Syria’s tableau of sanguinary carnage, which has flooded neighboring states with nearly 1 million refugees, is the latest example of how this sectarian conflict can spiral out of control. It also depicts how the long-standing rivalry between Saudi Arabia and Iran — at once religious and geo-strategic — is fueling sectarian tensions as both nations exert influence through proxies around the region.

A fount of Islamic civilization, Syria today is ground zero in that rivalry. Iran is giving critical support to the government, dominated by adherents to an offshoot of Shia Islam, while Saudi Arabia and other Gulf nations are deeply involved in backing the mostly Sunni rebel fighters.

“Sunnis and Shiites are fighting over control of the Middle East and... Syria is in the middle of that struggle,” said Syria expert Joshua Landis, director of the University of Oklahoma’s Center for Middle East Studies, during a recent public debate in Washington.

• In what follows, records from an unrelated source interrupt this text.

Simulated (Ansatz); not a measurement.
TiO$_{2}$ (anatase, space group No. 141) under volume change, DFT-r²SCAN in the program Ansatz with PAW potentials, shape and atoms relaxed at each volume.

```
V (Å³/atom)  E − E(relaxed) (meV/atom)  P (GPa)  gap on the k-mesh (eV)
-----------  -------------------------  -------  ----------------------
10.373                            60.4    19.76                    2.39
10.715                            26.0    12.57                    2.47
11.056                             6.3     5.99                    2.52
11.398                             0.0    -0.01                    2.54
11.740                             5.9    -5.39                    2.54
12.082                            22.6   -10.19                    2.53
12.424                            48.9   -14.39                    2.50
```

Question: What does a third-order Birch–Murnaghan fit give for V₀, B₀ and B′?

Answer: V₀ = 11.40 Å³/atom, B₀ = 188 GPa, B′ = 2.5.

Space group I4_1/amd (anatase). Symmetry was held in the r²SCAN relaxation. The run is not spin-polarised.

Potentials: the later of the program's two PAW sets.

Their enmity has sharpened in recent years because of Iran’s pursuit of a nuclear weapons capability. Saudi Arabia and other Sunni Arab states fear that this would give Iran a huge advantage in its ambition to become the region’s dominant Islamic power.

 

Saudi-Iranian antagonism also was augmented by the unintended consequences of US policies in Iraq. Failing to appreciate the depth of sectarian feelings, the US-led push for democratic elections facilitated the rise to power of a Shia government and the spread of Iranian influence in this key Arab country.

Pro-invasion policy-makers in Washington “puffed themselves up into believing that religion didn’t matter anymore in the Middle East,” Landis said in an interview. “They really enabled the ‘Shia crescent’ to take shape…[by giving] power to the Shia in [an] Arab country in the Ottoman lands. This was a terrible insult to many Sunnis who had always believed and always identified Arab nationalism with Sunni Islam.”

Iraq illustrates what happens “when we operate in the Middle East based on our own conceptions of what are the issues and who are the players,” said Vali Nasr, an expert on Shia Islam and Dean of Johns Hopkins School of Advanced International Studies. “Our conceptions become at odds with reality and that proves to be catastrophic. [In Iraq] we thought it’s all going to be about democracy and dictatorship and our entire strategy was upended by another axis of conflict that we were completely taken unawares by.”

Sunni-Shia tensions that go back 1,400 years are more volatile nowadays in part because they coincide with widespread anti-American feelings, and a rise in religious conservatism. In addition, the two sides have access to more lethal weapons than in the past. They also have adopted more sinister methods for indiscriminately murdering civilians, including remotely controlled car bombs and suicide missions.

This lethality is evident in the Shia-Sunni violence in recent months that has scarred the land stretching from Lebanon’s Mediterranean coast to the mountains of inland Pakistan, where Sunni extremist attacks on Shia communities have become endemic. Last month, 84 civilians were killed in the bombing of a vegetable market in Quetta. In Baghdad on February 28, a series of bombings in Shia neighborhoods killed 22. In December, clashes between Sunnis and Alawites, a Shia-related sect dominating the Syrian government, in Lebanon’s seaside city of Tripoli left 17 dead.

Sectarian conflict “is going to get worse regardless of how Syria goes in the next several years,” said a US State Department official in a recent interview. “It is rapidly becoming the axis around which much of Middle Eastern politics is organizing… What’s interesting is that the dynamic is becoming important even in some countries where there aren’t any Shia.”

For example, Egypt’s minuscule Shia population is hardly a threat. But during Iranian President Mahmoud Ahmadinejad’s recent visit there he was treated to a public tongue-lashing from clerics at Al Azhar, the renowned center of Sunni learning, for allegedly trying to spread Shia Islam in Egypt.